Search code examples
nlptidyversestringrquanteda

Identifying, counting, AND labelling spaces in a column?


I have a dataframe of 1 column in R. In it is a bunch of names, e.g. Claire Randall Fraser. I know how to make a looping function that will apply a second function to each and every cell. But I'm stuck on how to create that second function, which will be to identify and LABEL each space (" ") in each cell. E.g. Claire[1]Randall[2]Fraser.

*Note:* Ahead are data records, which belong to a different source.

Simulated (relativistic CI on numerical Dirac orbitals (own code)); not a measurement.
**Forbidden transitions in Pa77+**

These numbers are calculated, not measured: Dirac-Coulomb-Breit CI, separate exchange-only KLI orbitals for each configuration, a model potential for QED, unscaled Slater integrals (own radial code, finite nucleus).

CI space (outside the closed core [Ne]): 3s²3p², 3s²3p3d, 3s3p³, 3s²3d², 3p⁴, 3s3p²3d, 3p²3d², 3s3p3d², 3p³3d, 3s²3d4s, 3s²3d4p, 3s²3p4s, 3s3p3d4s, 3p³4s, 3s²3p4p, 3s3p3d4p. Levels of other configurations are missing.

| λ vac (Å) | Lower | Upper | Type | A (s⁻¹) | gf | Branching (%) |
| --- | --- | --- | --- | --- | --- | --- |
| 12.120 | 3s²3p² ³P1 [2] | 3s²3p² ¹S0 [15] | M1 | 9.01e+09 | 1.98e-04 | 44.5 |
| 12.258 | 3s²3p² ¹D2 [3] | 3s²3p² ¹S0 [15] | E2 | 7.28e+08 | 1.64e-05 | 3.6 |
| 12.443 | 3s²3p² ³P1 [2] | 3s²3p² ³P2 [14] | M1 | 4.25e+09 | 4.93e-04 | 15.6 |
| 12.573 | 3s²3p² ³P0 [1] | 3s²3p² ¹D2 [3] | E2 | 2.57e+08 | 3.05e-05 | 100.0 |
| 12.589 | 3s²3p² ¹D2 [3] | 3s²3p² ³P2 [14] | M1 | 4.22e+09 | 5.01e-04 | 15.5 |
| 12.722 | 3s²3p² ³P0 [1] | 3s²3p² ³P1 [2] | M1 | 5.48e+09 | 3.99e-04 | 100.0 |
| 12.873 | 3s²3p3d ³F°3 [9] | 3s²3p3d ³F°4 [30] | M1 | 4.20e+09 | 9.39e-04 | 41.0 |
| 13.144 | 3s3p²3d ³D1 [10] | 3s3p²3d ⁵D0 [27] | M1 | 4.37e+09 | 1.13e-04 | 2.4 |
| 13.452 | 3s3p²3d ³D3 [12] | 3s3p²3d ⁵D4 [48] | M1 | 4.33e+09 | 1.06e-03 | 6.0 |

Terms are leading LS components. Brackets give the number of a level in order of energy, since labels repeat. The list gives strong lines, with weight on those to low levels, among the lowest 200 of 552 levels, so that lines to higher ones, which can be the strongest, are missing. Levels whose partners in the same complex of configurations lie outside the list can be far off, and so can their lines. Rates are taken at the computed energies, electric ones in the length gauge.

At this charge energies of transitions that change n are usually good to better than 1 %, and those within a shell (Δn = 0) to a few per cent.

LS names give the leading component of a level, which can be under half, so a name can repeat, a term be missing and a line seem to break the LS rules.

Is there a way to do this? Thanks in advance, and please explain like I'm a beginner in R.


Solution

  • Here's an initial solution using a mixed bag of methods:

    Data:

    str <- c("Claire Randall Fraser", "Peter Dough", "Orson Dude Welles Man")
    

    Solution:

    library(data.table)
    library/dplyr)
    
    data.frame(str) %>%
      # create row ID:
      mutate(row = row_number()) %>%
      # split strings into separate words:
      separate_rows(str, sep = " ") %>%
      # for each `row`:
      group_by(row) %>%
      # create two new columns:
      mutate(
        # add a column with the run-length number enclosed in "[]":
        add = paste0("[", cumsum(rleid(row)), "]"),
        # paste the separate names and the values in `add` together:
        str_0 = paste0(str, add)) %>%
      # put everything back onto the original rows:
      summarise(str = paste0(str_0, collapse = "")) %>%
      # deactivate grouping:
      ungroup() %>%
      # remove string-final `[...]`: 
      mutate(str = sub("\\[\\d+\\]$", "", str))
    

    Result:

    # A tibble: 3 × 2
        row str                        
      <int> <chr>                      
    1     1 Claire[1]Randall[2]Fraser  
    2     2 Peter[1]Dough              
    3     3 Orson[1]Dude[2]Welles[3]Man